On February 7, 2011, Oklahoma State University basketball player Darrell Williams was charged with sexually assaulting two women at a party on December 12, 2010 in Stillwater, Oklahoma.
The women alleged that Williams shoved his hand down their pants at the party and digitally penetrated them. Williams was charged with one count of sexual battery and four counts of rape by instrumentation.
Williams went on trial in July 2012. The women, who were white, testified that Williams, who was black, groped them against their will. One said Williams grabbed her and dragged her into the back yard where she was assaulted. The other said she was attacked in the basement.
The women testified that they identified Williams after police showed them a photograph of the team. Defense lawyers contended that the women misidentified Williams and argued that the identification process was invalid because the police used a team photograph rather than a traditional photographic lineup containing individual photographs. Several defense witnesses testified that multiple players at the party were wearing similar Oklahoma State warm-up suits.
Williams denied the allegations.
On July 23, 2012, the jury acquitted Williams of one count of sexual battery and two counts of rape by instrumentation. He was convicted of two counts of rape by instrumentation. The jury recommended a sentence of one year in prison. Williams was taken into custody pending formal imposition of sentence by the trial judge.
In August, 2012, the defense filed a motion for a new trial claiming that the prosecution withheld mental health records of the victims. The records called into question the reliability of the women’s account. The defense also argued that the jury had improperly visited the scene of the party during deliberations.
On October 12 2012, Payne County District Court Judge Phillip Corley denied the motion for new trial and sentenced Williams to one year in prison, but suspended the sentence. Williams then was released from custody.
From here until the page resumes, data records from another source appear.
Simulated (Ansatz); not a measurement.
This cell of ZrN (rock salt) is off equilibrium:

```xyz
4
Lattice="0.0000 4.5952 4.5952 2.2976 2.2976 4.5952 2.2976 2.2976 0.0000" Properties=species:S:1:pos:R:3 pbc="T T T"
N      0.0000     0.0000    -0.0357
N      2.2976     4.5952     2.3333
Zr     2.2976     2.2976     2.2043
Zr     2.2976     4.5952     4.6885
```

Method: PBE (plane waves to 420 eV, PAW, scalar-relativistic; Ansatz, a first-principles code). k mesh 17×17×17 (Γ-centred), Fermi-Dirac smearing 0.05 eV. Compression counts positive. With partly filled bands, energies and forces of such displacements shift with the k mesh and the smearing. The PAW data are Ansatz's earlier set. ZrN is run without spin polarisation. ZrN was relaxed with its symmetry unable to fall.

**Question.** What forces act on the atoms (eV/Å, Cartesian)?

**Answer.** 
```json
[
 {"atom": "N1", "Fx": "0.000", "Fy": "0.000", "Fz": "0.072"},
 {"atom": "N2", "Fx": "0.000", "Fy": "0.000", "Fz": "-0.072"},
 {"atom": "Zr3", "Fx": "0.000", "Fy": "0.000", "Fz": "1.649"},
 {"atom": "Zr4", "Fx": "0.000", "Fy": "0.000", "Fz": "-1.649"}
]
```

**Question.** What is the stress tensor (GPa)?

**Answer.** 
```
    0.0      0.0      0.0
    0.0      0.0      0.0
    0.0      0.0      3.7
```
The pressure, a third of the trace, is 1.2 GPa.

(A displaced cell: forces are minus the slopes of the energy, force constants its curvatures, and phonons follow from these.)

In April 2014, the Oklahoma Court of Criminal Appeals reversed Williams’ convictions. The Court ruled that the jury had visited the scene of the party and then had discussed it during their deliberations—a violation of their oaths as jurors to consider only the evidence presented in the courtroom.
On June 23, 2014, the Payne County District Attorney dismissed the charges.
In November 2014, Williams enrolled at Texas A & M University-Commerce. He played for the university basketball team and was granted an extra semester by the NCAA so he could complete his academic studies and receive a degree.
In March 2015, Williams was named Lone Star Conference Player of the Year, Newcomer of the Year and first-team all-conference.